Uncaptured, touted earlier this season as a Kentucky Derby contender, will provide some star power Tuesday night at the $500,000 Prince of Wales Stakes at Fort Erie Racetrack.
Trainer Mark Casse said he received repeated requests from officials of the US$1-million Haskell Invitational to have Uncaptured run Sunday in the Grade 1 event at Monmouth Park. But Casse will send the son of 2004 Kentucky Derby runner-up Lion Heart to the second jewel of Canada's Triple Crown instead.
"They were phoning me every day, they wanted him," said Casse, who has been named Canada's top trainer five times. "Mr. Oxley (owner John Oxley) and I talked about it and we felt this just made the most sense.
"This horse has now shown a fondness for dirt moreso than synthetic which is why we didn't run him in the Queen's Plate. If he can run well in this race that could set him up for the Travers Stakes (a $1-million Grade 1 dirt event Aug. 24 at Saratoga) in his next start. We just looked at all of our options and thought this was the best race for him.''
The 1 3/16-mile Prince of Wales is the lone Canadian Triple Crown event run on dirt. The $1-million Queen's Plate goes on Woodbine's polytrack while the $500,000 Breeders Stakes is 1 1/2-mile race on grass.
The decision to run Uncaptured at Fort Erie also makes economic sense.

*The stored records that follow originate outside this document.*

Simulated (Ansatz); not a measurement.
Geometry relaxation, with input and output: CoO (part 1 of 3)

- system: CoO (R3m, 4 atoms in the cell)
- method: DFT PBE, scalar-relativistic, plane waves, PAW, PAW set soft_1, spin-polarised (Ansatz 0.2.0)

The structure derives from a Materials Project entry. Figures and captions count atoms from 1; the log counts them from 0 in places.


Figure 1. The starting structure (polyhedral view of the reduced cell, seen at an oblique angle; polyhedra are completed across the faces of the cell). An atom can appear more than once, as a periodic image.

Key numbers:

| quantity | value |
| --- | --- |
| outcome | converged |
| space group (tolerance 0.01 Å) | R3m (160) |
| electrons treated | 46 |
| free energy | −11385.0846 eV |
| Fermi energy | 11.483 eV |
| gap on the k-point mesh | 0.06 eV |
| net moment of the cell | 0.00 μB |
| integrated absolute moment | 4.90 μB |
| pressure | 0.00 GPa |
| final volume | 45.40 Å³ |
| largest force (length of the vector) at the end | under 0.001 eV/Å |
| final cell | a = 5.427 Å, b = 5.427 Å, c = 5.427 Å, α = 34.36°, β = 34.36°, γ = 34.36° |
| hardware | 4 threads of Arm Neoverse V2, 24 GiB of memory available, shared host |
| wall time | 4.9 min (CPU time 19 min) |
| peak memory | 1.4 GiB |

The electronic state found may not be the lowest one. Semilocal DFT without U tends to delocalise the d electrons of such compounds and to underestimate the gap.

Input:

Uncaptured is a serious contender for the $300,000 winner's share, especially with Queen's Plate champion Midnight Aria not running. Finishing first in the 1 1/8-mile Haskell would be worth $600,000 but also very difficult with a field featuring Canadian-owned Kentucky Derby runner-up Golden Soul and Preakness winner Oxbow.
A second-place finish in the Haskell would be worth about $200,000.
Uncaptured was Canadian thoroughbred racing’s top horse of 2012 and the country’s champion two-year-old male after winning six of seven starts, including five stakes races. Uncaptured has been second in three of his four events this year but was a horse many thought would be a legitimate Kentucky Derby contender in 2013.
After finishing second as the 3-1 favourite in the $550,000 Spiral Stakes in March, Uncaptured was a distant 10th in the Grade 1 $750,000 Bluegrass Stakes despite being the 7/2 early favourite in the Kentucky Derby prep race.
Roughly three weeks later, Uncaptured was the 2/5 favourite in the $116,600 Wando Stakes. But he finished 1 1/2 lengths behind Pyrite Mountain over 1 1/16 miles on Woodbine's polytrack, edging third-place finisher Midnight Aria by a nose.
Uncaptured was also second in his last start, the $100,000 Matt Winn Stakes at Churchill Downs, losing by a head to Code West in the 1 1/16-mile dirt race.
"I ran him kind of quickly (after Bluegrass Stakes) and he was second in Wando but his next race was much better," said Casse. "The Matt Winn Stakes was a very tough race . . . it was unfortunate he got beat but he ran very well.
"Since then we've given him a bit of a break but he's been training really well."
Casse said Uncaptured was scheduled to arrive at Woodbine on Wednesday from Churchill Downs. He'll continue training at the Toronto track before heading to Fort Erie early Tuesday.
Uncaptured is one of 10 horses nominated for the Prince of Wales, and four entered by Casse. The others include Jagger M (owned by Gabe Grossberg) as well as Spring in the Air and Dynamic Sky, horses also owned by Oxley. However, Casse said the plan is to have three go postward at Fort Erie with Spring in the Air likely to be the one left out because the filly could run in another event the following week.
This year's Prince of Wales features two breaks from tradition. It will be run during the week and in the evening rather than a Sunday afternoon. Tuesday nights are usually a solid draw at Fort Erie and track officials feel staging their marquee event then gives them the best opportunity to capitalize on race interest.
Casse said running in twilight hours shouldn't be a problem for Uncaptured.
"He has run at night," Casse said. "I think it makes sense for a Tuesday evening.
"It will be a little different but I'm looking forward to it.''
The absence of Midnight Aria removes some of the intrigue at the Prince of Wales, leaving Wando as the last horse to win Canada's Triple Crown in 2003. Trainer Nick Gonzalez confirmed last week he wouldn't run Midnight Aria at Fort Erie because the horse hadn't fully recovered from his impressive wire-to-wire Queen's Plate win in hot, muggy conditions.
Casse understands the decision.
"I'm disappointed for Nick and Martha Gonzalez because they're very good friends of mine and when I'm in a race if I can't win I want them to," he said. "I always like what's best for racing and from that point it would be much better if he was there.
"But it definitely helps our chances of winning."